Mine Hill & Schuylkill Haven Railroad
BY EARL J. HEYDINGER
RLHS Bulletin Vol 107, Pages 28 - 32
Most active of the operators mining and shipping coal for the opening, on December 3rd, 1824, of the Schuylkill Canal was the New York and Schuylkill Coal Co., with extensive land holdings on the West Branch Schuylkill River. While the act incorporating the M. H. & S. H. Railroad was in the Legislature, the Pottsville Miners Journal, on April 7th, 1827, reported that this company was running levels for a railroad along the West Branch and, on November 3rd, 1827, that the coal company planned to let contracts for railroad construction within six to eight weeks. The preliminary work by that company may account for the speed with which the Schuylkill Haven road developed after its incorporation on March 24th, 1828.

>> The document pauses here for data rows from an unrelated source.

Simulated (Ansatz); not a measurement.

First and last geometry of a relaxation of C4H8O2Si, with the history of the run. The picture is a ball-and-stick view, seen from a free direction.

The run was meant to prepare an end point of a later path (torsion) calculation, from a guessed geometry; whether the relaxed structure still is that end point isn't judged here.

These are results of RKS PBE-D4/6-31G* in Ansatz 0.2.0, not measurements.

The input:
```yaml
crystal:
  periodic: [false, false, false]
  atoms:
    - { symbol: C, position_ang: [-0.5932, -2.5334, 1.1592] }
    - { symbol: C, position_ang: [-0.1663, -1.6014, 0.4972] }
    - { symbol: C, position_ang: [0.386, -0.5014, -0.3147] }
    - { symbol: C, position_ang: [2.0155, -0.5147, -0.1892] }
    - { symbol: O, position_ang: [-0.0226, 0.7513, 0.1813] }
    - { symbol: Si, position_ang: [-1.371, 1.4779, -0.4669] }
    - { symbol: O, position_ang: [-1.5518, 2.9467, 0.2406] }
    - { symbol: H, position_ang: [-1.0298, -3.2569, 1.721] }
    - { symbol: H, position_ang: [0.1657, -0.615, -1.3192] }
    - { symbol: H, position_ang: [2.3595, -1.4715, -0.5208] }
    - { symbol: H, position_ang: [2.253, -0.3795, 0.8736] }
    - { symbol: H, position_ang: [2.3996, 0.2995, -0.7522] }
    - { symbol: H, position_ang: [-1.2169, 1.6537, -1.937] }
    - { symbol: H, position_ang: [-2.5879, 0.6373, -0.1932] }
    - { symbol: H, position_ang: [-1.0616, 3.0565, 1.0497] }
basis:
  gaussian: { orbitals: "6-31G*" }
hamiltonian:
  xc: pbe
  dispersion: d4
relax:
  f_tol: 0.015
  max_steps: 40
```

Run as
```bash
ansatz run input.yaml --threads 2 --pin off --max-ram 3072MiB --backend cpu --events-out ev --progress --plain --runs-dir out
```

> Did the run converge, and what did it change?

The railroad organized on May 21st, 1828, with Burd Patterson among its managers, and Samuel H. Kneass, who visited England with Strickland, as Engineer. By April, 1831, the heavy down track carried coal ten miles, from above Mine Hill Gap to Schuylkill Haven on the canal. The light return track was progressing. During the remainder of 1831, the line carried 17,559 tons of anthracite to the canal. Predictions then made of 100,000 tons annually received ridicule. The road carried over 1,500,000 tons in 1859.
In 1832, George Smith reported the track as being 4" x 7" rails with 12" x 2" strap iron, on 10" x 8" sleepers, notched for rail and placed on four-foot centers. R. A. Wilder, engineer of the railroad company said that the track was of 3" x 7" oak, with 15-foot strap rail 12" x a", consisting of 15 miles of main and 5 miles of branches.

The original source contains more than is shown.